The first step to making your city not a crime-ridden violent shithole is to stop treating it like a badge of honor.

NYC is like this to some extent, but not nearly as extreme as the Bay Area.

Reminds of this choice quote from the Onion: "In addition, 3 million New Yorkers reportedly left the city because they realized the phrase "Only in New York" is actually just a defense mechanism used to convince themselves that seeing a naked man take a shit on a park bench is somehow endearing, or part of some shared cultural experience."[1]

The Bay Area is much worse in this regard. It's the sort of place where privileged rich people treat objectively terrible, horrible as some sort of rite of passage. There's some kind of sick, perverse pride in living in a 24-hour The Wire episode.

[1] http://www.theonion.com/articles/84-million-new-yorkers-sudd...


There is an attitude, a bohemian attitude, a beatnik attitude... that it is more free to live with the junkies and the prostitutes and the gang bangers than to be hiding away behind some gate.

This is what is ultimately being destroyed in San Francisco. A real understanding of what it means to be free.


People used to put up with the same violence in NYC, till they got sick of it and elected mayors who cared about fighting crime more (messrs giuliani and bloomberg). Back in the messrs koch and dinkins eras, NYC was a dump, by and large.

San Jose takes crime seriously and it's constantly up there among the safest large cities in the US.

One can only wish The EB will take crime more seriously. SF is slowly taking crime more seriously. Maybe the EB can lear from SJ and SF a bit.

Undoubtedly some people will raise the issue of profiling criminal behavior[1]. If I had to choose between simmering street violence and occasional police excess (where one can seek redress), I'd choose the latter. Not sure why the EB is so anti-police so much as to spite their own safety. The good of being better policed vastly outweighs, to me, the occasional bad cop. But to each their own.

One phenomenon I don't understand so well. In NYC I'd see people dress us as (wannabe) mobsters (acquire their style), but they were no mobsters, tho maybe they idolized them in some way --they would complain that they'd get flack from the police. Maybe if they didn't try to pretend to be toughs the police wouldn't think they were toughs. I can see some similarities in the 'anarchists' in the EB.


  and elected mayors who cared about fighting crime more
https://en.wikipedia.org/wiki/Crime_in_the_United_States

It's not at all clear that the drop in the crime rate since the 90s can be solely attributed to greater policing.

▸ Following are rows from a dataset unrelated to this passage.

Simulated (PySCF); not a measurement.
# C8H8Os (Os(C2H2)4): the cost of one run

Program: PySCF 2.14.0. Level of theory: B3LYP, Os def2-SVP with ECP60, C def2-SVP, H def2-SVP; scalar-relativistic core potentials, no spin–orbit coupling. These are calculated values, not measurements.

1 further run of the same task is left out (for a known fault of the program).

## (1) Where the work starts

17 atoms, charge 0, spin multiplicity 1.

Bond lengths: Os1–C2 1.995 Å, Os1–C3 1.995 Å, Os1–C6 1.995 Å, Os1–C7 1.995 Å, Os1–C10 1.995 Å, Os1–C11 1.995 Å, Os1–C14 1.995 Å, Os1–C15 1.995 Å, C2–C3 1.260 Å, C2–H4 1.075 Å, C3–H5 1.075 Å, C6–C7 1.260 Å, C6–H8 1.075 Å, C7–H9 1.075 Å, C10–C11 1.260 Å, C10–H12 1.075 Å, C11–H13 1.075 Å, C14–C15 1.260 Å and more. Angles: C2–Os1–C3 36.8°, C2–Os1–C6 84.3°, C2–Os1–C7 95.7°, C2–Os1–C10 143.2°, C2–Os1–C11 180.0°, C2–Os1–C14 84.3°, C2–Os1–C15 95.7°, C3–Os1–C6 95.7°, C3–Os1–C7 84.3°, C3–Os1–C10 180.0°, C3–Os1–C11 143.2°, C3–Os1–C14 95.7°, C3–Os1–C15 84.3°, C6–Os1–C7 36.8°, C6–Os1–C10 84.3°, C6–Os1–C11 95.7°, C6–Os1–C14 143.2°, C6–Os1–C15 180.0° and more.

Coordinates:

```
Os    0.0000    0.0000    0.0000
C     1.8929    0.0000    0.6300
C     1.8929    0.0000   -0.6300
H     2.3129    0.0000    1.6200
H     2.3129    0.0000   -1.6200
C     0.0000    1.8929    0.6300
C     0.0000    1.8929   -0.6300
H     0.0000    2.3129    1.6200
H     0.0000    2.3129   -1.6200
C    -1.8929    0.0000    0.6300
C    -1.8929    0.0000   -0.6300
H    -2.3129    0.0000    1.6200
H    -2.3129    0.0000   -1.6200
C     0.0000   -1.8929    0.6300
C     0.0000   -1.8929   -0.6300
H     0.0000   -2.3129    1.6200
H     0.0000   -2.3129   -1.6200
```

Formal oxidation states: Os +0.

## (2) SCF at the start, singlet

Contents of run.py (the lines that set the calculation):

No but it doesn't exacerbate the issue. See Detroit and Chicago for their experience with crime in 'a time of declining crime rates'.


> One can only wish The EB will take crime more seriously.

'wish' is a good term to use here, since I don't see any other way of reducing crime in Oakland since they have no money to provide nearly enough police services, and can't really tax their residents any more since they're already financially overburdened.


A few do, most don't. It's a big place.


It's a tiny place.


SF is tiny. The Bay Area is not.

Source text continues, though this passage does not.